I would assume that most of the major powers have an "official" language which a significant share of the population throughout their empire can speak reasonably fluently. The further you get from the regional capitals and centers of trade and power, however, the less of that you'll typically see. After 300+ years, most of the core worlds of each empire should have converged toward only moderately different dialects of the official language, and in some cases those could be almost indistinguishable. When you've got mass entertainment in another language, it does affect local speech over time through the incorporation of stray words and phrases, and any planet with a solid HPG connection is going to receive enough communication and mass-viewing content to draw the languages together over time.
Movies and TV programs created for nationwide consumption have unified the language and dialects within the US to a surprising degree just over my lifetime. There's still a noticeable difference, but it's much more subtle now. I can still make fun of them over it, and expect that they'll do the same, no real offense intended or taken.
Note that English gradually drifted away from its largely Germanic origins as it became heavily influenced by more local Gaelic and French cultures as well as Latin, but the drift of both England's English and American English have been fairly similar over time, largely because of the strong cultural interaction between them, and both sharing some of the same outside influences. Basically, pre-Shakespearean "Olde English" is just about as foreign to an Englishman as to an American. Most residents of the two modern cultures can converse normally with those of the other country, aside from a few stray words, or occasional awkward secondary shades of local meaning to an otherwise identical word (example: beyond its application to animal carcasses and pillows, "stuffed" in America also refers to having over-eaten, while in England it takes on the secondary meaning of "pregnant"; aside from a smooth surface, "flat" in America refers to a punctured tire, where in England it's an apartment). Most of those instances would be easily understood through context or a brief moment of confusion and an explanation, and most content intended for interplanetary consumption would very likely provide that as a matter of course after the first awkward "incident" or two.

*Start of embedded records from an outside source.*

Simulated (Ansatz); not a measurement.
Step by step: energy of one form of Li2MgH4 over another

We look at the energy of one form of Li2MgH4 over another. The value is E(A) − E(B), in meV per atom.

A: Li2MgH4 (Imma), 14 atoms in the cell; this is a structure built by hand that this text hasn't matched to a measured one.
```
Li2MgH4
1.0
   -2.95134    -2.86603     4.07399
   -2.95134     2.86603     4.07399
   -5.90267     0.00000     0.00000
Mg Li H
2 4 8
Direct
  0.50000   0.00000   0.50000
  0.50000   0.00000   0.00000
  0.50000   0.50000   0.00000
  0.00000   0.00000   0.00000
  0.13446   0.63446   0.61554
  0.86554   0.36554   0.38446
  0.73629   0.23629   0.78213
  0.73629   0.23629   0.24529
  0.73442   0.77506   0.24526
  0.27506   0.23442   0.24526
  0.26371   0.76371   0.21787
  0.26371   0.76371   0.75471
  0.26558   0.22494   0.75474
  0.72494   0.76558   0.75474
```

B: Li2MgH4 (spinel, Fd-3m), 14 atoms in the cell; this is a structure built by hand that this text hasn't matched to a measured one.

I would expect that the "official" languages spoken within MOST of the major factions of the Inner Sphere (not necessarily as their primary language) would eventually end up about as close as America's, England's, and Australia's versions of English, with the more remote locations drifting to something half-way in between that and whatever the strongest local influence might be. Some, like the FWL, would likely retain much more internal variation than those of House Kurita.